This fall, when you see Canada Geese heading south for the winter, flying along in V formation, you might consider what science has discovered as to why they fly that way: as each bird flaps its wings, it creates an uplift for the bird immediately following.
By flying in V formation the whole flock adds at least 71% greater flying range than if each bird flew on its own. People who share a common direction and sense of community can get where they are going more quickly and easily because they are traveling on the thrust of one another. When a goose falls out of formation, it suddenly feels the drag and resistance of trying to go it alone and quickly gets back into formation to take advantage of the lifting power of the
bird in front.
If we have as much sense as a goose, we will stay in formation with those who are headed the same way we are. When the Head Goose gets tired, it rotates back in the wing and another goose flies point. It is sensible to take turns doing demanding jobs with people or with geese flying south.

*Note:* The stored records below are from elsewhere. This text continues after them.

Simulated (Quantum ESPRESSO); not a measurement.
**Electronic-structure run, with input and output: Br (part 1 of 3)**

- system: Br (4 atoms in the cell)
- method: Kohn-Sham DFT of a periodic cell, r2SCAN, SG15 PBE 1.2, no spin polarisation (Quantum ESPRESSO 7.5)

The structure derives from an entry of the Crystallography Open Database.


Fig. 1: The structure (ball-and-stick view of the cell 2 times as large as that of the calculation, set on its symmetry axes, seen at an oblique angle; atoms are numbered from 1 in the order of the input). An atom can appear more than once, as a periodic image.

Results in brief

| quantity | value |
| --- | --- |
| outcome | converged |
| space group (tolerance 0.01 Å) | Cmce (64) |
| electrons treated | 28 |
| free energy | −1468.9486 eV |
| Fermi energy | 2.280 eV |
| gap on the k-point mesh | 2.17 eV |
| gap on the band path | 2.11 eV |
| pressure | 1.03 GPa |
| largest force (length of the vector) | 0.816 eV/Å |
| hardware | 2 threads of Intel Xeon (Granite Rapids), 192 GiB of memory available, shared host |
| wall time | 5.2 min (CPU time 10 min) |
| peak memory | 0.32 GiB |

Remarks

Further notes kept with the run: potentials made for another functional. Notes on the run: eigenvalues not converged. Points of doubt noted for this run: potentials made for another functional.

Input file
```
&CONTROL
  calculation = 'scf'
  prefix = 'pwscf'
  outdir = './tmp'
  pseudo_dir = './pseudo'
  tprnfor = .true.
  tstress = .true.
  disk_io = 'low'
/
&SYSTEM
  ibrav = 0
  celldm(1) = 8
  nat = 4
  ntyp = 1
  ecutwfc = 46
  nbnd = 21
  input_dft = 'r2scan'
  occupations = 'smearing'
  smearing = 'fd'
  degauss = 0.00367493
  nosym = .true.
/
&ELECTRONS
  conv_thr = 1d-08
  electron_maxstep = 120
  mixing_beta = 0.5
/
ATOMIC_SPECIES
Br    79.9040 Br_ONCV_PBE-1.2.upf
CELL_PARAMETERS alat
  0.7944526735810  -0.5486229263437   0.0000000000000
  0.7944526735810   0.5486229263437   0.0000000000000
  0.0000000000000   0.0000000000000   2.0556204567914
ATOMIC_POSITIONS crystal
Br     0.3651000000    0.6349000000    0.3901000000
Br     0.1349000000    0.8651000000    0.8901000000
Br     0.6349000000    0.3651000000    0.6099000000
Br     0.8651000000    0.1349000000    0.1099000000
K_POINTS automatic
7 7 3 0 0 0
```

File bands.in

Geese honk from behind to encourage those up front to keep up their speed. What do we say when we honk from behind? Finally, and this is important, when a goose gets sick, or is wounded by gunshots and falls out of formation, two other geese fall out with that goose and follow it down to lend help and protection. They stay with the fallen goose until it is able to fly, or until it dies. Only then do they launch out on their own, or with another formation to catch up with their group.
If we have the sense of a goose, we will stand by each other like that.